Updated: May 5, 2023

I’m delighted to have another guest blog this month! Morgan-Jayde Milne, a PhD Candidate at the University of Birmingham, shares some top tips for coping with rejection based on her PhD research. Thank you, Morgan, for such insightful and practical advice!

Rejection in dance is unavoidable. It is likely to happen to us all at one stage in our careers or another, whether that be at an audition, for a place in a choreographed piece, or by a teacher. Being rejected is hurtful, disappointing, and frustrating, especially after all the hard work, sweat, and tears you put into training. After being rejected you may find yourself questioning your ability as a dancer, your future chances in the industry, your identity as a dancer, your confidence, and your motivation to continue. It is a difficult situation to cope with but can be overcome – however, dancers are often unaware of how to deal with rejection. So, here are 5 tips that can help you cope.

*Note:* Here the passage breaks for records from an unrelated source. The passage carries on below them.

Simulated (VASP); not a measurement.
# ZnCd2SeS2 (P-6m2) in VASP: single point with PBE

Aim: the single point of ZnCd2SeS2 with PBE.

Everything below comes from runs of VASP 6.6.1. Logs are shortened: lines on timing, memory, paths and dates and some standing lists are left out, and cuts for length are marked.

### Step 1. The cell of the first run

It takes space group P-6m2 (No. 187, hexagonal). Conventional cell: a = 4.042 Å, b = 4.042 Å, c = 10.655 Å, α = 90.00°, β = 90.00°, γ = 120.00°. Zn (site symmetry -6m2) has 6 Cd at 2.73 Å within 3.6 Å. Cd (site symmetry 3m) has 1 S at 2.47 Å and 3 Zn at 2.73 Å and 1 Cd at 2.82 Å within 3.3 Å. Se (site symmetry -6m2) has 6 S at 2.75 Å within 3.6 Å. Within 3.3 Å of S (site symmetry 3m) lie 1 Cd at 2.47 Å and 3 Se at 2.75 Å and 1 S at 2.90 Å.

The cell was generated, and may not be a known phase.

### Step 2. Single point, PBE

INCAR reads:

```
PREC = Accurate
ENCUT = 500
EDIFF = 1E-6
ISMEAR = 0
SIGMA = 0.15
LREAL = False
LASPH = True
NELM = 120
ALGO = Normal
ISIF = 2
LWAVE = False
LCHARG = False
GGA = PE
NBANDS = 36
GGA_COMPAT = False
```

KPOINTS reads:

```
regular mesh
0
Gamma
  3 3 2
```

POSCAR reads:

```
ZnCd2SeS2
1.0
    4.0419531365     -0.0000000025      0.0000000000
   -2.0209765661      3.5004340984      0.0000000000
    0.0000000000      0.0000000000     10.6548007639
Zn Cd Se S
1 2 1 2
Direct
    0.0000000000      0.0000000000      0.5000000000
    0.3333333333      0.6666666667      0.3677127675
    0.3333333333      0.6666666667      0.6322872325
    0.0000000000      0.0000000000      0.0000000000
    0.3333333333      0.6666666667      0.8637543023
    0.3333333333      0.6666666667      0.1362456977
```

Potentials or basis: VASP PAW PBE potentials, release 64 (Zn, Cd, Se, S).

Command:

1. Accept and allow yourself to feel and express any emotions that come with the rejection.

Often, dancers are taught to have thick skin and just get on with it if they are rejected. But this can make you feel like you have to ignore and avoid the negative emotions, or perhaps that they are not acceptable. Rejection can cause emotions like sadness, anger, guilt, disappointment, disbelief and many more. Accept the emotions that you feel and let yourself experience them. It is important to give yourself empathy and be ok with how you are feeling to overcome the rejection and move forward.

2. Consider what you can take away from the situation you were rejected in.

Rather than reflecting on the rejection and how this is a threat or harm to you as a dancer, try to reframe the rejection into a learning experience for you to grow from. This is a mental skill referred to as cognitive reappraisal. For example, maybe you got to meet a new choreographer, or learn a new dance skill or move that you liked. How will that help you going forward? When we are rejected we tend to reflect on the negatives and what went wrong, so instead try focusing on what went right and how you can learn. Try making a list of questions to prompt you after situations like auditions on your phone, in a notepad, or where is most accessible for you.

3. Reflect on past positive and enjoyable experiences in your dance journey.

Try to look back and remember the times in your dance journey when you have been successful and how that felt. Think about how enjoyable dance is for you and how much you love dance to help you see the other side of rejection. This will help re-motivate you and remind you of why you dance. It will also help to reduce the negative or unpleasant emotions you may feel and increase the feeling of more positive emotions.

4. Remember your self-worth and value.

Don’t take the rejection personally. It is one situation that someone has decided you are not right for. And this is often due to reasons outside of your control. Remember, that one rejection does not dictate all possible future opportunities. It is not everyone in the dance industry rejecting you and there will be other chances where you can attend and be successful. Try using positive self-talk (i.e., your inner voice) to remind yourself that you are enough, and success will happen. In the same list as the questions prompting you to use cognitive reappraisal, write some affirmations for your self-talk following rejection that remind you of your worth and value both as a dancer and as a person.

5. Accept support from those around you.

You may find yourself switching off from those around you after you have been rejected. That is ok if this is how you cope. But remember that support from others is critical to coping with rejection: this has been found in recent research amongst dancers who had been rejected (Milne & Neely, 2022). Support can help you to remind yourself of your worth, re-motivate you, and generally make you feel better. Try talking to your support network and advising them of the kind of support you would like to receive after a rejection. For example, you may like to be reminded you are good enough and you can do it, you may prefer that they emotionally console you and do not talk about the rejection, or you may ask them if you can simply vent to them.

We all cope in different ways and sometimes it takes time to work out how we as individuals best cope. These tips will help you begin your discovery into coping with rejection and will help you to keep it in perspective. Remember, a "no" can also mean "next opportunity!"


Milne, M. J., & Neely, K. C. (2022). Exploring female dancer’s emotions and coping

experiences following deselection: An interpretative phenomenological analysis. Psychology of Sport and Exercise, 63, 102289.